Provizio is gearing up to take autonomous driving mainstream by aiming to make its 5D Perception technology as ubiquitous as seat belts.
Irish start-up Provizio showed off its car safety technology at the Consumer Electronics Show (CES) conference in Las Vegas last week and announced plans to make it available to drivers by 2025.
Founded in 2019 by former Arralis CEO Barry Lunn, Provizio has developed a five-dimensional perception system called 5D Perception that it claims can continually see, track and interpret vehicular behaviour and identify roadway elements – even during bad weather conditions.
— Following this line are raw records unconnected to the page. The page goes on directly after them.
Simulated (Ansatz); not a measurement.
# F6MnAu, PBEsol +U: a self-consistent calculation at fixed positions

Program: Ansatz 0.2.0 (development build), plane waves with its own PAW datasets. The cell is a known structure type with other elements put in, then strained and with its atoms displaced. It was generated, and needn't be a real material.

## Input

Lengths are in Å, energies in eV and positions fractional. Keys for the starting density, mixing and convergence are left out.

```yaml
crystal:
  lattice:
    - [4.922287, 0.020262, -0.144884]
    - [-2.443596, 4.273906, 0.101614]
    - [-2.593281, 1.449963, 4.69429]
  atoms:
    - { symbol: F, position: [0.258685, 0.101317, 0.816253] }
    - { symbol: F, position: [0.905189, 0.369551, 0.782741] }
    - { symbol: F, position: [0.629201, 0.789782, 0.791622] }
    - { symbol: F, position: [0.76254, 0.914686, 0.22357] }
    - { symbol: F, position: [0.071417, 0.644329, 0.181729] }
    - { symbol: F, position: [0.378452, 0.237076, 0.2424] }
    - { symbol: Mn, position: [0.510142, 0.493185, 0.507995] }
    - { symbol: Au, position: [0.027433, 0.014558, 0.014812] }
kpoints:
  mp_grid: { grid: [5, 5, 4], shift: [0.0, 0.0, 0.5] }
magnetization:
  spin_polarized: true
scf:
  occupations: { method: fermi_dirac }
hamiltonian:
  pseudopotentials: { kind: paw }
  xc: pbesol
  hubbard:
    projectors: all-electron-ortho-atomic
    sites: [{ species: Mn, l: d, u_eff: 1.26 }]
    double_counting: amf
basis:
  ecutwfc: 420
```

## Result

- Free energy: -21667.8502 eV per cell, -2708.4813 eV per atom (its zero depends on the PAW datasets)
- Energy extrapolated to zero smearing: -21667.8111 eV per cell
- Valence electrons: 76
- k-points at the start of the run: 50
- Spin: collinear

The start-up is headquartered in Limerick and raised €5.2m in seed funding in 2020 to work on this technology for preventing car accidents.
Lunn wrote in a recent public post that 5D Perception is “backboned by proprietary super-resolution imaging radar” and “sees the world in a LiDAR-like 3D point cloud” to always deliver precise range and velocity.
“The entire sensor is software defined and updatable over the air so a Provizio 5D Perception system learns and improves when deployed across millions of vehicles in trillions of scenarios,” he said.
Provizio is now working with partners in the industry to bring the technology to mass production by 2025. The Irish Times reported that the start-up is demonstrating the system’s capabilities on a specially equipped Land Rover at CES.
In June 2022, Provizio teamed up with researchers at Lero, the Science Foundation Ireland software research centre, to combine data from onboard cameras and radar sensors to help eliminate traffic accidents for human drivers and autonomous vehicles.
It also teamed up with Swedish micromobility company Voi to trial e-scooter safety tech.
Using its AI-based accident prevention technology, Provizio aims to ensure that Voi e-scooters can identify vehicles up to 200m away and pedestrians up to 60m away. The goal is to help predict and prevent potential accidents in real time.
“The real key to this technology achieving mass adoption is the ability for it to be implemented at scale,” Lunn added. “On any one day, Provizio and our partners are testing on roads in Shannon and Palo Alto, in German cornfields, down Pittsburgh mines or scooting in Stockholm.”